Equity release mortgages allow the over 55s to raise tax-free cash by borrowing against the value of their home, with the capital and interest paid off from the proceeds of selling the property after they die.
It is a lifeline for many retired homeowners struggling with low incomes or high debts.
The market is heavily regulated by the Financial Conduct Authority and the Prudential Regulation Authority (PRA), which has boosted customer confidence and driven rapid growth.
However, last week the free-market Adam Smith Institute suggested the sector is in “deep trouble”, with the regulator missing opportunities to manage the risks. Should you be alarmed?
The Adam Smith Institute’s warning centred on one of the most attractive equity release features, the no-negative equity guarantee.
This pledges that nobody can owe more than the value of their mortgaged property, regardless of what happens to house prices. Even if the amount raised by the house sale is not enough to repay the outstanding loan, neither the customer nor their estate is liable to pay any more.
The guarantee shifts risk from customer to lender, because if house prices crash and it cannot recoup its money from the property sale, it must still stand by the guarantee even if it means making a loss.
Report author Kevin Dowd, professor of finance and economics at Durham University, warned that providers have undervalued their guarantees, creating “a ticking time bomb”.
He said the PRA had knowingly allowed firms to use valuation methods that are “unfit for the task”, even though its own stress tests suggest a 30 per cent house price fall could trigger losses of between £2-3 billion.
Equity release mortgages allow the over 55s to raise tax-free cash
Not everybody is convinced. The former pensions minister and now House of Lords member Baroness Ros Altmann said that she did not believe the problem is as huge as Professor Dowd has suggested: “All risk models will show different outcomes, depending on the assumptions used and there can be no ‘right’ way of assessing these things in advance, because nobody knows what will happen.”

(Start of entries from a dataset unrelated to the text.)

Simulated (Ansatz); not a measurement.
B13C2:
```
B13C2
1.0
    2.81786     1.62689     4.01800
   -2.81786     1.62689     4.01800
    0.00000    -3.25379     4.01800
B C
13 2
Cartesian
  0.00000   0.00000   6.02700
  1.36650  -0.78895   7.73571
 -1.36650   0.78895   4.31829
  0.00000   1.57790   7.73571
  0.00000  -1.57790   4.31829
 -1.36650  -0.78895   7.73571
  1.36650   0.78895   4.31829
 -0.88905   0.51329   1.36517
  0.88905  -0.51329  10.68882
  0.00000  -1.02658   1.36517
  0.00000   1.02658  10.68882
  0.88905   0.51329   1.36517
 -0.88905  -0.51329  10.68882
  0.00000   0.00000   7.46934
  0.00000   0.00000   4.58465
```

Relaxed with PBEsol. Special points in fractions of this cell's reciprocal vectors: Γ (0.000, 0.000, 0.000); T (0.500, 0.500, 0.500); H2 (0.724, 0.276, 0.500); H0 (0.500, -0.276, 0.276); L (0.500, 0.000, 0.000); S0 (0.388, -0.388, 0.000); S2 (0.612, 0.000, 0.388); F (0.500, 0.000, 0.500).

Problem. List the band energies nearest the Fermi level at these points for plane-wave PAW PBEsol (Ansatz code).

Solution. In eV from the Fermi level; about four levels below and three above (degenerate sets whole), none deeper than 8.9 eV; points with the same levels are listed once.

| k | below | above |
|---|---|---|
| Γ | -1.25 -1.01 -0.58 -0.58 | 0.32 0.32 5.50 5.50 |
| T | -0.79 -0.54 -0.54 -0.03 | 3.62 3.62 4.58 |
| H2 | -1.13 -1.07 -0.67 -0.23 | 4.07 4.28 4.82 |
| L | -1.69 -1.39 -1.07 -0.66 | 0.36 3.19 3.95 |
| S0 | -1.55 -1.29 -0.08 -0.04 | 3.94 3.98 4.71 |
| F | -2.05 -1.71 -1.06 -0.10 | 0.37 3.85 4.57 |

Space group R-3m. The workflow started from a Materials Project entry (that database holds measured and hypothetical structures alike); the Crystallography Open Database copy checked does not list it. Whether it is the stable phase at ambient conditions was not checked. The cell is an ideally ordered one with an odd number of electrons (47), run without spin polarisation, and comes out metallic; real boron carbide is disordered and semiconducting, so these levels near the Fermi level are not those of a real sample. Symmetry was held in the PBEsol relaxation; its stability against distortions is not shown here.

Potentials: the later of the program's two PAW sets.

She said she would not wish to go back to the days when people did not have a no-negative equity guarantee: “The fall in house prices in past cycles caused enormous misery to those who found they owed much more than the value of their home and were at risk of losing it.”
Baroness Altmann said she thought equity release loans were “rather expensively priced” but at least this gives lenders a financial buffer: “Property prices would have to fall enormously and people with these mortgages would have to live a very long time, before losses are incurred.”
She said that for some, an equity release loan may still be the best way to raise short-term fi nance to pay for emergencies, such as care.
Dean Mirfin, chief product officer at specialist equity release advisor Key Retirement, said the research suggested not only that house prices fell sharply, but also failed to recover. “Our typical customer is 71-years old, which means these loans typically have 15 or more years to run, giving plenty of time for prices to bounce back.”
Equity release mortgages will mature over many years rather than all at once, again limiting any losses. “Our typical loan-to-value is just 28 per cent of property value, which gives lenders a large financial cushion,” he added.
Crucially, customers should not lose out, even in the highly unlikely event that their lender goes bust. He said: “Terms and conditions on your loan cannot be changed in any way.”
Equity release may be growing quickly, but it remains a small market, around 2 per cent of all mortgage lending. “
A sustained 30 per cent house price crash with no recovery would inflict much greater damage on the standard mortgage market than on the equity release sector,” he said.
It is a lifeline for many retired homeowners struggling with low incomes or high debts
Stephen Lowe, director at specialist retirement group Just, said Professor Dowd had not shown how he had arrived at his numbers so it is impossible to say if they are correct: “However, we agree firms should be prudent and set aside sufficient resources to allow for shocks in the economy.”
Just has set aside enough financial resources to cope with an overnight 28 per cent house price collapse with no recovery ever. Lowe added: “This is much stronger than the more severe economic scenarios that the Bank of England prescribes for the banking sector.”
Equity Release Council chief executive Jim Boyd said customers have a range of safeguards, including stringent regulation and a code of conduct for members. “Our customers enjoy three levels of protection: structured and regulated financial advice, independent face-to-face legal advice, and clear product safeguards.”
Even if there was a catastrophic house price crash, equity release customers should be relatively immune. Those over-borrowing on standard mortgages may bear the brunt of negative equity.